Then there’s the problem of how iTunes manages the actual media files behind all these lists. If you’ve ever tried to manually copy, move, or back up your iTunes media library, you know how difficult it is just to find the stuff on your hard drive, let alone show iTunes where it is once you’ve moved it. And can anyone explain to me why iTunes puts movies, podcasts, TV shows, and voice memos into subfolders of the “iTunes Music” folder, mixing them up with individual music albums, while mobile apps are in a separate folder on the same level as iTunes Music? And why is it that I can I use iTunes to synchronize my mobile and desktop calendars and address books, but to synchronize my photo albums, I have to fire up a separate program, iPhoto?

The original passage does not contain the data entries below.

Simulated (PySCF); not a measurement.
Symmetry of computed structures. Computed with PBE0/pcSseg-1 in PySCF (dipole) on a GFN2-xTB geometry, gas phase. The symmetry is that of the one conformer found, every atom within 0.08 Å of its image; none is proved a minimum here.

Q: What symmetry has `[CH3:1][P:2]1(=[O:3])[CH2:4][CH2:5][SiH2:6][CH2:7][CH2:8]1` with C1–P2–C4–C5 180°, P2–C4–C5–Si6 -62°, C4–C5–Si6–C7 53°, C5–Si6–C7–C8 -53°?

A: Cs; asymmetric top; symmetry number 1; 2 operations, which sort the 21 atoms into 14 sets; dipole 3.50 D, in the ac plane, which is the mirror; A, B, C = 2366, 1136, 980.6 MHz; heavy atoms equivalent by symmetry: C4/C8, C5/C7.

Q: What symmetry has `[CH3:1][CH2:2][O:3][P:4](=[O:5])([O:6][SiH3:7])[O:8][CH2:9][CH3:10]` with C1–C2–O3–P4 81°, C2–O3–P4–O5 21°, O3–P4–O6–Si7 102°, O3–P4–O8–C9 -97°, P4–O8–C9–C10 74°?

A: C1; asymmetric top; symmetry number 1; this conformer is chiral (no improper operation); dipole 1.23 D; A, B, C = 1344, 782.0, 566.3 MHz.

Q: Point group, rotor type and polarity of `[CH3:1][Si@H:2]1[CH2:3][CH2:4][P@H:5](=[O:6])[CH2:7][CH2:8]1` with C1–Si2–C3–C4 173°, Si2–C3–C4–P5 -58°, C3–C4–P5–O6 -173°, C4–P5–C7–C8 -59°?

The only antidote for software cruft, alas, is to start fresh. As Stephenson writes:

At some point, one must ask the question: is this really worth it…? Should we throw another human wave of structural engineers at stabilizing the Leaning Tower of Pisa, or should we just let the damn thing fall over and build a tower that doesn’t suck? Like an upgrade to an old building, cruft always seems like a good idea when the first layers of it go on—just routine maintenance, sound prudent management. This is especially true if (as it were) you never look into the cellar, or behind the drywall. But if you are a hacker who spends all his time looking at it from that point of view, cruft is fundamentally disgusting, and you can’t avoid wanting to go after it with a crowbar. Or, better yet, simply walk out of the building—let the Leaning Tower of Pisa fall over—and go make a new one THAT DOESN’T LEAN.

As a daily user of iTunes, I feel like one of those hackers. I just want to go after the program with a crowbar. Better yet, I want Apple to build something new. And my bet is that Apple’s engineers feel the same urge. But given everything the company has riding on iTunes, the idea of rebuilding the program from scratch (or more likely, breaking it into several programs, in order to bring some logic to the media management madness) must seem incredibly risky and ambitious.

We all know what can happen when such projects go bad—can anyone say Windows Vista? So, instead, Apple will just keep adding cruft, until, at some point around iTunes 11 or 12 or 13, the program will simply suffer a total musical meltdown, like HAL doing his rendition of “Daisy, Daisy.”

Or perhaps there’s a way out. I am optimistic about Apple TV, which, as Jobs emphasized in his keynote, is deliberately designed to be un-computer-like. Asking users to navigate an iTunes-like interface using just a tiny remote control would be patently ridiculous—and because the Apple TV is a streaming device, rather than a storage device, there’s less need for all that complexity anyway. So the Apple TV navigation screens are a model of stripped-down simplicity. They’re reminiscent of, but even simpler than, the mobile versions of iTunes (meaning the iPhone, iPod, and iPad versions).

As more and more people get used to the TV and touchscreen approaches to media management, Apple may come under increasing pressure to port this kind of simplicity back to the Mac and Windows versions of iTunes. That’s my hope, anyway. The sooner Apple demolishes iTunes and builds a new software tower as the hub for its nifty complex of media devices, the happier I’ll be.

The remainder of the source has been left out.